@vsr1 runing SELECT DISTINCT userId FROM default WHERE clientId=$clientId AND type='User';
returns the following error
Index scan timed out - cause: Index scan timed out
Post explain. How many entries you have matching clientId. you may have to increase indexer timeout
About 5.5 millions
{
"plan": {
"#operator": "Sequence",
"~children": [
{
"#operator": "IndexScan3",
"covers": [
"cover ((`default`.`clientId`))",
"cover ((`default`.`userId`))",
"cover ((meta(`default`).`id`))"
],
"distinct": true,
"filter_covers": {
"cover ((`default`.`type`))": "User"
},
"index": "ix1",
"index_id": "26b5b6c5f9954389",
"index_projection": {
"entry_keys": [
0,
1
]
},
"keyspace": "default",
"namespace": "default",
"spans": [
{
"exact": true,
"range": [
{
"high": "\"ba2e8f22-1b7b-4407-82fa-445400fb4afd\"",
"inclusion": 3,
"low": "\"ba2e8f22-1b7b-4407-82fa-445400fb4afd\""
}
]
}
],
"using": "gsi"
},
{
"#operator": "Parallel",
"~child": {
"#operator": "Sequence",
"~children": [
{
"#operator": "Filter",
"condition": "((cover ((`default`.`clientId`)) = \"ba2e8f22-1b7b-4407-82fa-445400fb4afd\") and (cover ((`default`.`type`)) = \"User\"))"
},
{
"#operator": "InitialProject",
"distinct": true,
"result_terms": [
{
"expr": "cover ((`default`.`userId`))"
}
]
},
{
"#operator": "Distinct"
},
{
"#operator": "FinalProject"
}
]
}
},
{
"#operator": "Distinct"
}
]
},
"text": "SELECT DISTINCT userId FROM default WHERE clientId='ba2e8f22-1b7b-4407-82fa-445400fb4afd' AND type='User'"
}
Plan is optimized. Given clientId 5.5 million qualifies? Then you have to increase the Indexer time out.
@vsr1 , is there any tricks to get result faster? I need to send notifications less than a minutes
You can use JavaSDK aynchrouns operation see if that helps. Once you get first userId you can use second query and return results.

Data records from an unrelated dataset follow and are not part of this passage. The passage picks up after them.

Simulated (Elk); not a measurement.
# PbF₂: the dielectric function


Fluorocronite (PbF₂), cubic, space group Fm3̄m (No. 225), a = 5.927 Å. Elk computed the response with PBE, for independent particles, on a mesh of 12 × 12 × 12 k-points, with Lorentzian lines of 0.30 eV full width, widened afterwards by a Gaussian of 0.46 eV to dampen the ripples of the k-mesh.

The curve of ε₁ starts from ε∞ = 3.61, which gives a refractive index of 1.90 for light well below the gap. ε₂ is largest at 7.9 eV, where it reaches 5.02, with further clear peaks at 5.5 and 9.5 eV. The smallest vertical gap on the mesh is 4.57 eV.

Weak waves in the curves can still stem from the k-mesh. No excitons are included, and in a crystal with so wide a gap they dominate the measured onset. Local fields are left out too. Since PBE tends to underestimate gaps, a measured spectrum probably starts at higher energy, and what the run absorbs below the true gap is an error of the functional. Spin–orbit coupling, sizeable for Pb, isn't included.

If you can handle DISTINCT in application, you can use OFFSET and LIMIT
OR use keyset pagination
CREATE INDEX ix1 ON default( clientId, userId ) WHERE type=‘User’;
SELECT DISTINCT userId FROM default WHERE clientId=$clientId AND type=‘User’ AND userId > $userId ORDER BY userId LIMIT 1000;
start userId with “” and repeat query until now more rows with last userId as input to next one As described here https://blog.couchbase.com/offset-keyset-pagination-n1ql-query-couchbase/
@vsr1 I am using Streaming rows in nodejs client https://docs.couchbase.com/nodejs-sdk/2.6/n1ql-queries-with-sdk.html#streaming-rows
I have error event with code 1080
1080
Timeout [setting] exceeded
Timeout was exceeded.
@brett19 How can I increate timeout in nodejs?
Using userId > $userId
, must I use ORDER BY userId
to guarantee that I iterate all users?
you can use ORDER BY userId if it uses index i mentioned it will be no-op.
@vsr1 What happens if I dont use ORDER BY
, I think may be I get a userId mode than one time and never get other userId
User ORDER BY and let query decide and use index order.
How can I increate timeout in nodejs?
@vsr1 How you create index for the following query (Please explain why , I have question about ORDER BY and !=)
SELECT a,b FROM default
WHERE
type='MyType' AND
c=$c AND
d!=$d AND
e IN [$e1,$e2]
ORDER BY
z
@vsr1 Is it possible to cover UPDATE
too?
UPDATE default SET a='A' WHERE b='B'
UPDATE need to update whole document, not partial update. So it needs Fetch the document and can’t be covered.
d != $d is DNF transformed d < $d || d > $d. Follow the rules described here https://blog.couchbase.com/create-right-index-get-right-performance/.
UPDATE need to update whole document, not partial update. So it needs Fetch the document and can’t be covered.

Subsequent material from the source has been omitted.